Implementing Efficient Camera ISP Filters on GPGUs Using OpenCL

Jongtae Park*, Beron Facchini*, Jingun Hong*, Bernd Burgstaller*
*Dept. of Computer Science, Yonsei University

1. Introduction

Researchers and developers alike have become interested in accelerators for extremely demanding computations. As a result, GPUs, which have been originally intended for 3D graphics, have recently acquired general purpose computing capabilities to exploit the abundant amount of parallelism offered by these architectures. This trend is collectively known as GPGPU computing [5]. In response to increasing numbers of vendor-specific platforms and programming interfaces, OpenCL has been proposed as an open standard for GPGPU computing. Digital image processing is an application domain with an abundant amount of parallelism: algorithms often apply to single pixels or sub-parts of an image, with no (or little) dependencies between them. Nevertheless, because of GPGPU hardware idiosyncrasies, achieving high performance for such algorithms is still a challenging task. In this paper we investigated how camera ISP filters can be implemented on NVIDIA’s CUDA architecture using OpenCL. Our work shows how performance bottlenecks with ISP algorithms can be avoided and how programming techniques for GPGPUs can be utilized specifically for image processing. The remainder of the paper is structured as follows: in Section 2 we survey related work. In Section 3 we introduce our filter algorithms and the GPGPU-specific optimizations. In Section 4 we present our experimental results. We draw our conclusions in Section 5.

2. Related Work

2D image processing has been achieved through a restricted form of 3D graphics processing since GPUs have become programmable. Early approaches required knowledge of GPU programming like Direct3D or OpenGL in which each pixel can run one or more small programs called vertex shaders and pixel shaders. Mcguire’s demosaicing and median filters show reasonable performance on GPUs with this approach [4, 5]. In this paper we approach image processing as a form of GPGPU computing based on OpenCL. OpenCL is geared towards general-purpose computing and it is platform-independent, which will provide a straight-forward mapping (i.e., re-compile) of code onto other types of parallel accelerators such as the IBM Cell Broadband Engine or DSPs.

3. Camera ISP Filters

Many different image filter algorithms exist, but very few are actually required for camera ISP pipelines. We focused on common filters, including filters from the post-ISP pipeline, for which we were able to derive optimization methodologies that will apply to the majority of image filter algorithms. Our implementations comprise five kinds of filters: color reconstruction (a.k.a. demosaicing), color model conversion, noise reduction, image convolution and pixel blending. Although pixel blending is not an essential component of ISP pipelines, it is a computationally intensive
filter. Mapping such a filter on a GPGPU can yield reasonable frame rates.

3.1 Work-group Size

The work-group size is a crucial factor that determines how effectively the GPGPU CUs are utilized. Note that this factor depends on how many active threads and work-groups a CU on a particular GPGPU can have. In other words, it depends on the hardware specification. Moreover, even if we find best block size, we cannot use it when an input image is not divisible by that size. It is therefore hard to make a decision of a proper block size. Nonetheless, we could achieve reasonable performance by following a basic idea in which we schedule threads as many as possible onto CU. In this paper, we employed a 16x20 work-group which results in 93.8% utilization of feasible threads of NVIDIA GTX275 CUs (total work-groups: 3, total scheduled threads: 960, the maximum number of active threads per CU: 1024). We could attain speedups over arbitrary work-group sizes in all filters using this size and it works best in our loading scheme (see below). A block size divisible by 32 usually shows good performance because CUDA schedules 32 threads (called warp) at once.

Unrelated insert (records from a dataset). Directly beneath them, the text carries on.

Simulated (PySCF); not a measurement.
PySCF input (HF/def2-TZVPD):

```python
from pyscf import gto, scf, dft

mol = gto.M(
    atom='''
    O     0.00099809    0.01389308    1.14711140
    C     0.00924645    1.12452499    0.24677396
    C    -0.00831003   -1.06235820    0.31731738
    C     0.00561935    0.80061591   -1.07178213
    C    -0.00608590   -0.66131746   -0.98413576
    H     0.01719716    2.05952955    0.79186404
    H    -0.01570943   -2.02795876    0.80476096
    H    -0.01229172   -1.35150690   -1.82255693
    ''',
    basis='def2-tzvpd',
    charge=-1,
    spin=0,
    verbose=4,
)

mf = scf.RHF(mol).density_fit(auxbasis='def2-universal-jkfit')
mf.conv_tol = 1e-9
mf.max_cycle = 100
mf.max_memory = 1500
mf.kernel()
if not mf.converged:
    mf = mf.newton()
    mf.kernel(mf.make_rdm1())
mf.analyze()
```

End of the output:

3.2 Utilizing Local Memory

It is common with image processing algorithms that the computation for a given pixel refers to neighboring pixels (e.g., with mask-based algorithms like thresholding or averaging, see also Fig. 1(b)). Overall, such algorithms read each pixel value several times, which suggests to load pixel data from global memory into local memory; local memory is a CU-specific low-latency memory [2] with about 100x lower memory latency than global memory. The more neighboring pixels on the global memory we refer to, the bigger performance degradation we experience, especially with large-sized masks. It is therefore important to utilize local memory to hide the latency to global memory for performance gain. For this, the basic idea is that we load work-items from the global memory and store these into the local memory only once. After that, we never refer to work-items that reside in global memory during the filter invocation. Instead, we refer to the work-items on the local memory as many times as we want. Nevertheless, it will barely causes the performance degradation thanks to the lower memory latency, as mentioned above.

3.3 Loading Scheme for Global Work-items

A straight-forward way to load data into local memory is to have each thread load one data-item. This scheme is optimal, but it is not applicable with filters that involve aprons, e.g., with convolution filters, because we need to load the pixels in the apron region as well. Fig. 1(a) depicts a loading scheme of apron pixels (gray area) by threads T1 ~ T3 and Fig. 1(b) depicts thread T1 applying a 3x3 mask (purple-colored) on the input pixel marked ‘T’. A naive way to load apron pixels is to have one thread of each work-group load all work-items into local memory. We define this as a one thread loading scheme. But it obviously introduces a bottleneck that makes all other threads wait for the ‘loading thread’ to complete memory transfers of apron pixels.

An obvious improvement will be to have multiple threads of a workgroup share the loading of apron pixels. As indicated in Fig. 1(a), a loading scheme that assigns each apron pixel to a thread needs to be devised. This loading scheme needs to balance the load among threads equally, and it needs to minimize executions of diverging branches: branch divergence occurs if threads of the same warp take different branches (with control-flow statements, e.g., if, switch, for, while). If this happens, the different execution paths must be serialized, increasing the total number of instructions executed for this warp. When all the different execution paths have completed, the threads of the warp continue in data-parallel way along a single execution path. In this paper, we propose the following loading scheme that shows a 55.8 speedup over the one thread loading scheme (for a 9x9 mask).

![Figure 1](image1.png)

(Figure 1) Loading work-items and applying a 3x3 mask

![Figure 2](image2.png)

(Figure 2) Pseudo code for proposed loading scheme

In our loading scheme, each row of threads loads two pixel-rows from the global memory and some of threads in a row also participate in loading apron pixels. Lines 11 ~ 19 take into account this operation. Although some rows in a work-group are idle (e.g., 4 out of 16 for 16x20 work-groups) this scheme is much faster than the one thread loading scheme and even two times faster than the loading scheme recommended by NVIDIA in the CUDA 3.0 toolkit, because of the row by row loading scheme without concern for top/bottom apron pixels. The number of diverging branches is 1512 for our loading scheme and 4344 for NVIDIA’s loading scheme. Note that our proposed loading scheme can be applied to any mask size as long as the width and height of a work-group are at least two times bigger than the radius of a mask. In contrast, NVIDIA’s proposed loading scheme only supports a mask size of 3x3 pixels.
3.4 Padding Local Memory

Local memory consists of memory blocks called *banks*, each of which has 32 bit words. If N memory requests from executing threads access the same memory bank, a *bank conflict* will arise, increasing N times the latency of local memory access. In the RGB color model 24 bits color arrays cause bank conflicts as depicted in Fig. 3(a).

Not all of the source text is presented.